"Conservation, cultural understanding and animal welfare are the three pillars of ethical falconry. To me, they are why the work of EFFC is so important in today’s fast-changing world."
Helen Macdonald is a falconer, naturalist and internationally renowned writer. She is best known for her best-selling 2014 memoir H is for Hawk, which depicted the training of a goshawk following her father's death. It won the Samuel Johnson Prize for non-fiction, the Costa Book Award and the Prix du Meilleur Livre Étranger, and has been translated into 24 languages. Ms Macdonald is a contributing writer for TheNew York Times Magazine and also writes and presents television documentaries, including 2017's H is for Hawk: A New Chapter (BBC Natural World and PBS Nature). She has been a falconer since 1983, and while she has worked in raptor conservation, domestic breeding and education, her first love is falconry in the field.
Allen Sangines-Krause, Ph.D
“A true falconer does not only hunts with hawks. A true falconer is a conservationist at heart whose love of birds of prey extends to all their surrounding environment.”
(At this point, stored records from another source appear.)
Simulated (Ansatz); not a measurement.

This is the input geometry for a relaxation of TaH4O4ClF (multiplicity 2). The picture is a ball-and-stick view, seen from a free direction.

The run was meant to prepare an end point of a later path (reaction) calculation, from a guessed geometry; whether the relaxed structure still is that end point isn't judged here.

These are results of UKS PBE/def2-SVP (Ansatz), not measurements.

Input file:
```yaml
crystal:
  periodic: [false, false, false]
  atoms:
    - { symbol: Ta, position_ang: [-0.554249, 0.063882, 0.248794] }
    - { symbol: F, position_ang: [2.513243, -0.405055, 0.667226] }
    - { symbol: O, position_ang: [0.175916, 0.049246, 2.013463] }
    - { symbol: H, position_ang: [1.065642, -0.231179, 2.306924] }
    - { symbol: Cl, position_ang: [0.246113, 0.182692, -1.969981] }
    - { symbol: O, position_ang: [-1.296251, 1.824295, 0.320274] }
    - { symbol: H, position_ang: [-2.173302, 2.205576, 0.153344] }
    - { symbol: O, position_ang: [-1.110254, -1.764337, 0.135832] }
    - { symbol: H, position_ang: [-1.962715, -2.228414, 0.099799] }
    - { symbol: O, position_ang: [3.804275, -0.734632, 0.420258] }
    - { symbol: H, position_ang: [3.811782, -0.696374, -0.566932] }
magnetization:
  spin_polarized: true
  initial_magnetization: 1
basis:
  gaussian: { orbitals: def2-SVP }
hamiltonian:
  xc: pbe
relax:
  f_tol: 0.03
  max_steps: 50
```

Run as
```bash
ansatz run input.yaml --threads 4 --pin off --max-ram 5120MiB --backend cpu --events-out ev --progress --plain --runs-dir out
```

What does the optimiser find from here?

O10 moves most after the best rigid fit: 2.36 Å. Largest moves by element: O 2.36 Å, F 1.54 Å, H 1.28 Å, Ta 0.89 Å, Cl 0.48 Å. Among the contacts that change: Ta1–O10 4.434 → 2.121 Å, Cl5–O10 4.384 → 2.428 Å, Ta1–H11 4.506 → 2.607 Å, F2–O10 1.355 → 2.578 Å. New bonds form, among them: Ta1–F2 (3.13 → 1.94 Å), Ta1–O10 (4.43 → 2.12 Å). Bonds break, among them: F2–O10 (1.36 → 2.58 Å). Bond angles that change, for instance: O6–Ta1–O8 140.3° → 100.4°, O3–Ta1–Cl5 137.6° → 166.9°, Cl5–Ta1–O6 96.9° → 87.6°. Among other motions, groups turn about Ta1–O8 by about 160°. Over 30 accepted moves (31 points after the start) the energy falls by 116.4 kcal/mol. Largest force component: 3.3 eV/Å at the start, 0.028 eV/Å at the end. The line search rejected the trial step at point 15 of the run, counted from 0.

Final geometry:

Allen Sangines-Krause is founding partner of BK Partners, a firm focused on private equity and real estate investments. Formerly, Mr Sangines-Krause held several leading positions in Goldman Sachs International (Advisory Director, Member of the Firmwide Commitments Committee, Managing Director, Head of Emerging Markets, Investment Banking Division, head of Russia and CIS, co-head of General Industrials-Europe and of the Spanish Team), and Goldman Sachs & Co (Managing Director, COO of the Latin American Group with responsibility for all investment banking business in the region). He is Chairman Emeritus of the Council of the Graduate School of Arts and Sciences, Harvard University, a member of the Campaign Board of the Historic Royal Palaces in the UK and a member of the Royal Institute of International Affairs. Mr Sangines-Krause holds a BA in Economics Summa cum Laude by Instituto Técnologico Autónomo de México and a PhD in Economics from Harvard University. The dissertation was entitled Interest Groups and Economic Performance and received the Banamex prize in Economics for 1987.
H.E. Mohammed Ahmed Al Bowardi
“The danger is that in becoming urban and technology-based, we fail to care for nature, so that one day nature will fail to care for us. Falconry has enabled us to hold on to that link, not just with the past, but with nature herself.”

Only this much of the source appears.